FRED-QD: A Quarterly Database for Macroeconomic Research

by Michael W. McCracken and Serena Ng

Abstract

In this article, we present and describe FRED-QD, a large, quarterly frequency macroeconomic database that is currently available and regularly updated at https://research.stlouisfed.org/econ/mccracken/fred-databases/. The data provided are closely modeled to that used in Stock and Watson (2012a). As in our previous work on FRED-MD (McCracken and Ng, 2016), which is at a monthly frequency, our goal is simply to provide a publicly available source of macroeconomic "big data" that is updated in real time using the FRED® data service. We show that factors extracted from the FRED-QD dataset exhibit similar behavior to those extracted from the original Stock and Watson dataset. The dominant factors are shown to be insensitive to outliers, but outliers do affect the relative influence of the series, as indicated by leverage scores. We then investigate the role unit root tests play in the choice of transformation codes, with an emphasis on identifying instances in which the unit root-based codes differ from those already used in the literature. Finally, we show that factors extracted from our dataset are useful for forecasting a range of macroeconomic series and that the choice of transformation codes can contribute substantially to the accuracy of these forecasts.
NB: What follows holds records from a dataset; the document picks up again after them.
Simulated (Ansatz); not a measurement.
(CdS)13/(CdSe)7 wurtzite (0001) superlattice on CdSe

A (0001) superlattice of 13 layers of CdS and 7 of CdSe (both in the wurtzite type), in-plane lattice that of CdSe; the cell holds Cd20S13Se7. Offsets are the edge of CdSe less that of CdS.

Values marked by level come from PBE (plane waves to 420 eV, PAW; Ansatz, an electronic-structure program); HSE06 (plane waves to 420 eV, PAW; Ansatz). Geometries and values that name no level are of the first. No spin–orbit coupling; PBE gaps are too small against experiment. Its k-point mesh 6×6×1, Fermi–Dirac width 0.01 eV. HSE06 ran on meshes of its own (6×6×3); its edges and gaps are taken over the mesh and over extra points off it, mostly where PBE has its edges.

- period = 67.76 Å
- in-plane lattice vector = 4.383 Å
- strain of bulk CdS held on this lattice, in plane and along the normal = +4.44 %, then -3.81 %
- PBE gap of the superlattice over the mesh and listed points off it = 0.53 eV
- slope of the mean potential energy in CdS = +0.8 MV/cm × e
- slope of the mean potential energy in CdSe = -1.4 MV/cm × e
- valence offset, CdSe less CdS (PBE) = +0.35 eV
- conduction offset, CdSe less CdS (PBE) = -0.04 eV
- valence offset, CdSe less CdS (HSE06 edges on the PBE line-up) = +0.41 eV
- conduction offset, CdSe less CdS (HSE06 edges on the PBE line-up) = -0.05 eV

Michael W. McCracken is an assistant vice president and economist at the Federal Reserve Bank of St. Louis. Serena Ng is the Edwin W. Rickert Professor of Economics at the Department of Economics and Data Science Institute at Columbia University and a research associate at the National Bureau of Economic Research. Financial support to Serena Ng is provided by the National Science Foundation (SES 1558623). The authors thank Aaron Amburgey and Joe McGillicuddy for excellent research assistance and especially thank Yvetta Fortova for being the FRED® insider who operationalized this project. 



INTRODUCTION

In our previous work, McCracken and Ng (2016), we describe and investigate a monthly frequency database of macroeconomic variables called FRED-MD. At some level, FRED-MD is not particularly innovative. It is, after all, just a collection of N = 128 standard U.S. macroeconomic time series that date back to January 1959 and have primarily been taken from FRED®, the data service maintained by the Federal Reserve Bank of St. Louis, and organized into a .csv file. That description, however, misses the point. Our main goal was to facilitate easy access to a standardized example of a data-rich environment that can be used for academic research. By automating this dataset, and maintaining a website that provides monthly frequency vintages, those who are interested in conducting research on big data can focus on the statistical problems associated with big data rather than having to put the dataset together themselves. This dataset frees the practitioner from dealing with issues related to, for example, updating the dataset when new data is released, managing series that become discontinued, and splicing series from different sources. More prosaically, FRED-MD facilitates comparison of methodologies developed for a common purpose.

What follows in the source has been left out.